With that in mind, Platte County will enjoy this first championship plaque but will have bigger goals starting with the eight-man brackets at Sectional 4 where only the top three advance to the Missouri State Wrestling Championships at each weight class — down from the normal four.
“We’ll use the (team title at Sectional 4) as a little motivation but really the motivation is we have to beat a couple of kids we lost to this week to get to the state tournament. That’s plain and simple,” Burress said.
Hulett started Platte County’s championship round off with important bonus points. After a 2-0 decision over Winnetonka junior John Nguyen in the semifinals, he fell behind Kearney freshman Ethan McMullen 2-0 in the opening seconds of the final.
The lead didn’t last long, and Hulett (31-5) scored his own takedown and quickly turned McMullen to his back and scored the fall in 1 minute, 51 seconds.
“Good for Caden to rally back, get the escape, get the takedown and right to the fall,” Burress said of his No. 4-ranked freshman.
The win closed Platte County within seven, but Fort Osage’s lead had increased to 16 by the time Burge took the mat at 132.
Burge (21-13) earned a pin in 59 seconds against Fort Osage freshman John Newton in the third-place match, coming back from a loss to Smithville senior and three-time state medalist JT O’Rourke in the semis of the bracket. Burge missed most of last season and was stuck at No. 2 on the depth chart as a sophomore but will have a shot to earn his first state berth next week.

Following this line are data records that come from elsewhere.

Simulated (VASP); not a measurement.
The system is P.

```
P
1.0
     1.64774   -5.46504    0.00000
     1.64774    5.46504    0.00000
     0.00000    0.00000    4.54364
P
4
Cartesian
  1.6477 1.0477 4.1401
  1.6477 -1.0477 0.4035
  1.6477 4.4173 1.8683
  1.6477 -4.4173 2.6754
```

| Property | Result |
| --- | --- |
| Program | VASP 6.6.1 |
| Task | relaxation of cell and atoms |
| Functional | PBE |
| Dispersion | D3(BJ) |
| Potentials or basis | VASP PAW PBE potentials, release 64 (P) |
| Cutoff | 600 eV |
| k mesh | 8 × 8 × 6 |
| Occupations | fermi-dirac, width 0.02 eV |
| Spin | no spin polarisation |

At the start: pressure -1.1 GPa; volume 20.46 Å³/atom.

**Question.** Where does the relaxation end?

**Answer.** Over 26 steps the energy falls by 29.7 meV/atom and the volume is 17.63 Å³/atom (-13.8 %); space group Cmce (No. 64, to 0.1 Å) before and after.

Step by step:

A state qualifier as a sophomore at 145 who missed a medal by one win, Parsons (26-7) fell behind 2-0 to First Osage senior Bryan Herrera in the 138 final. He came back with a five-point reversal plus two more near-fall points at the end of the first period in what became a 7-2 decision.
“The thing about Parson is he’s not scared of any moment; that’s for sure. He will go for it,” Burress said.
Suddenly within six points of Fort Osage, Platte County faced an important rematch in the 145 final.
Rocha (35-0) faced off for the second time with Kearney senior Garrett Deason (23-5) just a couple of weeks after their first meeting. Rocha came up with a takedown in the second period in what ended up a 3-1 decision — the same score as the previous match when Rocha scored the winning takedown late in the third period.
A two-time state medalist (fourth at 120 in 2019 and sixth at 138 in 2020), Rocha will face perhaps the deepest bracket again at Sectional 4.
“(Rocha) is doing a good job of staying to his strengths, and not making any mistakes is big,” Burress said.
McDaniel (27-10), who missed qualifying for state by one match as a sophomore, put Platte County in the lead for good with a pin in 2:45 of the third-place match against Smithville junior Aiden Krahn. McDaniel lost his semifinal by fall to Fort Osage senior Jesse Newton but came back with a key result in flipping the team race.
“I was trying to get a good seed, trying to help the team out, trying to get the fall,” McDaniel said, “and help our team win the district title.”
Lacina, a two-time state qualifier, kept the slim advantage intact at 160, essentially canceling out Fort Osage senior Jeremiah Phillips’ title at that weight. Lacina (20-7) went into overtime tied 1-1 with Kearney senior Will Locke in the third-place match, and after a scoreless 1-minute sudden victory period, Lacina earned an escape in the first tiebreaker period and won a 2-1 decision after riding Locke out for the full 30 seconds of the second tiebreaker period.
“The rideout was big because Drake, if you don’t know, is not much of a rider; that’s for sure,” Burress said. “He did a good job of returning and lifting and driving so I’m proud of him.”
Having to cut weight to make the lineup, Lacina lost a 5-4 decision in the semifinals to Smithville sophomore Riley Brown, who led 5-1 and held on late. Lacina now has an opportunity next week to achieve a likely extremely rare feat of qualifying for state in three different weights and going down each year. He went at 182 as a sophomore and 170 last year before dropping down again this season to 160.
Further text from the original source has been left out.